A Simple Semi-Automatic Text Summarizer


This one goes out to all the data geeks in the crowd….

In other posts, I’ve mentioned a text summarizer I’ve used to help me glean the salient points from a large amount of text.  The problem this tool addresses is simple: let’s say you’ve got several articles, or a book, or some other large chunk of text, and you want to discern the larger themes and semantic trends, of the text.  Trying to solve this problem algorithmically in a robust way for arbitrary text with enough quality for a public-facing product is a very hard problem.  But using a simple, time-honored approach borrowed from classical Information Retrieval can be good enough for occasional, personal use.  I’ve been using a simple script to do this, and I recently posted it on the web – give it a whirl:  http://luvogt.com/summ.html

At this point, you may be asking, “What the heck is he talking about?”  Okay, how about some concrete examples. As I mentioned in a previous post, I wanted to quickly discern the most important themes from a series of 41 posts on CNN Money that highlighted the best advice some successful business leaders had ever received.  So I plugged them into my summarizer, and this is what popped out (these are only the top terms):

Let me outline the lay of the land here: these are the words and phrases that appeared in the text of the 41 articles, sorted by a measure of “importance”.  You’ll note that the words have been mangled a bit – this is a process called stemming, which maps different forms of the same word to a semantically similar root (and also does something a little strange – converts the letter “y” to an “i” when at the end of a word).  The point here is that “drinking coffees” is semantically similar to “drinks coffee”, etc.  You’ll also note that some non-meaningful words like “the” and “of” are missing.  The summarizer is just trying to bypass these unimportant words and get to terms that express the core meaning.  The second column of the table is how many times each term has occurred across all of the documents, and the third column is how many unique documents this term has occurred in.  The last column is a magic number that takes the first two columns as well as other things like how long the word is, how many syllables it has, etc., into account to try to guess the importance of that term.  If you are at all familiar with “word clouds”, you could basically render these terms in decreasing font size to get a word cloud.
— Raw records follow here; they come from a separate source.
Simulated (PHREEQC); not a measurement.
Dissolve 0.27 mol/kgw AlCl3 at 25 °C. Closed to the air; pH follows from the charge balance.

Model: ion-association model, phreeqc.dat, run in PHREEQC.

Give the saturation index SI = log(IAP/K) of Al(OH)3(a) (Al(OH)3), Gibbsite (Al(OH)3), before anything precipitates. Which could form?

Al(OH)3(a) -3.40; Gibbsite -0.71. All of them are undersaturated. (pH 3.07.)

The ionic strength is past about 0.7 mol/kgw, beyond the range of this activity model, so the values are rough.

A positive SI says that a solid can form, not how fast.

Interpreting the output takes a little practice, but can help lead to a better understanding of the underlying text, especially for larger chunks of text.  In this case, for example, I scan down the list and ignore terms that appear in most of the articles (like “advice”), or which don’t have a lot meaning (like “because” or “really”).  If I do that, I identify a handful of possibly interesting terms, including: “people”, “company”, “interest”, “start”, “person”, “listen” and “think”.  If I go back and search through the original source documents for the context these words were used in, I quickly discover that one common theme is around establishing and building relationships with others through careful listening.  It’s interesting to note that when I summarized these articles manually, without the help of my tool, I identified “Listening and Respect” as the most important theme.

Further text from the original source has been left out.